Why is group theory the single greatest subject on God's green Earth?

Why is group theory the single greatest subject on God's green Earth?

what's an example of its use in engineering, CS, or social sciences

list one thing group theory is useful for
hard mode: no physics or chemistry or math

describes the symmetries of different minerals in geology.

prove it

I can't tell if I actually like group theory or if I'm just fond of it because it was the first time I was introduced to the novelties of abstract algebra

Everything after it (rings, fields, modules) was pretty uninspiring by comparison

You did groups before rings and fields? Interesting, I learned them before groups. I have to say that I find groups far more fascinating.

That is because you just heard about it.

true
im interested in algebraic algebra now

bump

Describes transformations in geometry and optics in a natural way.

Trivial example of crystal structure: All crystals which are on a regular cartesian grid. But well, one could probably argue that it is a flavour of chemistry as it's the organization of atoms in matter.

>Everything after it (rings, fields, modules) was pretty uninspiring by comparison


Did you just do the ring and field units in a typical intro algebra course? Or did you take full courses in commutative algebra and galois theory?

That is weird. Usually you do groups first and progressively add more structure, getting rings and fields.

In mathematics and abstract algebra, group theory studies the algebraic structures known as groups. The concept of a group is central to abstract algebra: other well-known algebraic structures, such as rings, fields, and vector spaces, can all be seen as groups endowed with additional operations and axioms.

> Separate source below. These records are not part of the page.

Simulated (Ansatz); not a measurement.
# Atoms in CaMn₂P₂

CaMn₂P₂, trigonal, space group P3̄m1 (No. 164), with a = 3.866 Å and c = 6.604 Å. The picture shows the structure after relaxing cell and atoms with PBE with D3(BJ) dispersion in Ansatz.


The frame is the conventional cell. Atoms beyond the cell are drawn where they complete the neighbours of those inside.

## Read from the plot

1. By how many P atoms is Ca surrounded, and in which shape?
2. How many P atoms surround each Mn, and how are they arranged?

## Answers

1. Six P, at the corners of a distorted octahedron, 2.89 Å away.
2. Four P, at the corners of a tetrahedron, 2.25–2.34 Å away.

Yes this is correct. Group is a more basic building block than rings and fields.

So that's it?
It's just a description? No special theorems that are useful in geometry of crystals or optics?

You have all the theorems about groups and subgroups of course. What they are useful for depends on which group you pick.

groups are nice but groupoids and monads are where the real math is

Astronomy seems the most god like to me.

You probably meant philosophy
It's alright user, I got your back

Semigroups find applications in CS, within automata theory especially.

This is what Evariste Galois invented overnight before he died right?

because you are an undergrad fag
with an iq of 110 with edgy beliefs.

>implying

group theory attracts people from all walks of education, even PhDs

>list one thing group theory is useful for
>except for each and every field it's used
wew lad

Haskell uses a lot of algebraic ideas.

Group theory is pretty essential in cryptography.

Social sciences analyze social networks and algebraic graph theory is a thing.

You'll find that it's mostly blue